CPI remains unchanged at 3.7%

Wednesday, March 23, 2011

Pretoria - The Consumer Price Index (CPI) remained unchanged at 3.7 percent in February, Statistics South Africa (Stats SA) said on Wednesday.

"The headline CPI (for all urban areas) annual inflation rate in February 2011 was 3.7 percent. This rate was unchanged from January 2011. On average, prices increased by 0.7 percent between January 2011 and February 2011," said Stats SA. 

Higher insurance and healthcare costs were the main reasons for the monthly increase in prices.

The figure was much in line with market expectation.

Nedbank said it forecasted inflation will move gradually higher over the next four months on the rising global food and fuel prices. A firm currency and price sensitive domestic consumers will contain the increase to around four percent up in April.

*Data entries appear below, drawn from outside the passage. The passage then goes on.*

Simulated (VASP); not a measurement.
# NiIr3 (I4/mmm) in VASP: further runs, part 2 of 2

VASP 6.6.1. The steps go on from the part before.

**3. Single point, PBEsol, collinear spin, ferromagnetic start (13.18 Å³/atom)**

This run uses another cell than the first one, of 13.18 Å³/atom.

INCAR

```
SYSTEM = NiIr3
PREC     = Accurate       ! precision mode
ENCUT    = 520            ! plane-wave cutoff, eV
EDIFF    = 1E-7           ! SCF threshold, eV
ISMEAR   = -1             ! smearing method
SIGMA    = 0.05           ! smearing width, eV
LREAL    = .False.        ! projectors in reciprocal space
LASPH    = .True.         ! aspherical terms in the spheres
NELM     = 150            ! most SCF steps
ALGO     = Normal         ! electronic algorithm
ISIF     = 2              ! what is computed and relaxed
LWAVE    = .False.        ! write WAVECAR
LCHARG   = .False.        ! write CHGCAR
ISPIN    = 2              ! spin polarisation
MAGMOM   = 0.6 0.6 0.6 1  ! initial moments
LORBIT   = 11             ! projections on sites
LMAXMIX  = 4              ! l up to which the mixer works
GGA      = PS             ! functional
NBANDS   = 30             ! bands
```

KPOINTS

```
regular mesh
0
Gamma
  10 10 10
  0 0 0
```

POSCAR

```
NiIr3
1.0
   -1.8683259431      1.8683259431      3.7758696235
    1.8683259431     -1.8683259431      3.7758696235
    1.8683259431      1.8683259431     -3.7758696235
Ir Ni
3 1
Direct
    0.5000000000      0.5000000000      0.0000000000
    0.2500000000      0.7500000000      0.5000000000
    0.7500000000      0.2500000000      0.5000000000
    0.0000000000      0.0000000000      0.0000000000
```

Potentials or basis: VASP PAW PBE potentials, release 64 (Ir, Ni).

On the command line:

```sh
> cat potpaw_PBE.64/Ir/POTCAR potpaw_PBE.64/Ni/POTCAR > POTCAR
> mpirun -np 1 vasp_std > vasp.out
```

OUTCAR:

"Thereafter, inflation is forecast to rise at a faster pace as stronger domestic spending helps producers and retailers to restore margins eroded by heavy discounting and rising labour costs," said Nedbank.

In the second half of the year, a softer rand and higher international food as well as other commodity prices are also expected to add inflationary pressures. At the end of the year, inflation is forecast to come around 5.7 percent close to the Reserve Bank's inflation target band of six percent.

Upside risks to the forecast, however, are above inflation wage increases, the sharper than expected depreciation of the rand, further oil price increases and persistently high global food prices.

The data comes as the central bank's Monetary Policy Committee (MPC) is deliberating whether to keep unchanged or raise interest rates. The MPC began its second two-day meeting of the year yesterday.

"The risks of a rate hike earlier than what we are currently anticipating have increased over the past month, with food, oil and other commodity prices continuing to rise. The Bank may opt to react pre-emptively, hiking rates in the second half of the year. 

"However, we believe that this would do little to contain inflation and risks curbing the economic recovery. As a result, the Reserve Bank is only forecast to raise interest rates in the first quarter of 2012," said Nedbank.

Investment Solutions economist Chris Hart said the MPC will likely keep rates as is at 5.5 percent -- its lowest in 30-years. The decision on rates will be made public tomorrow.

"If the rand remains strong, there will be no need for a hike this year," said Hart.

Since December 2008, the repo rate has been cut by 650 basis points.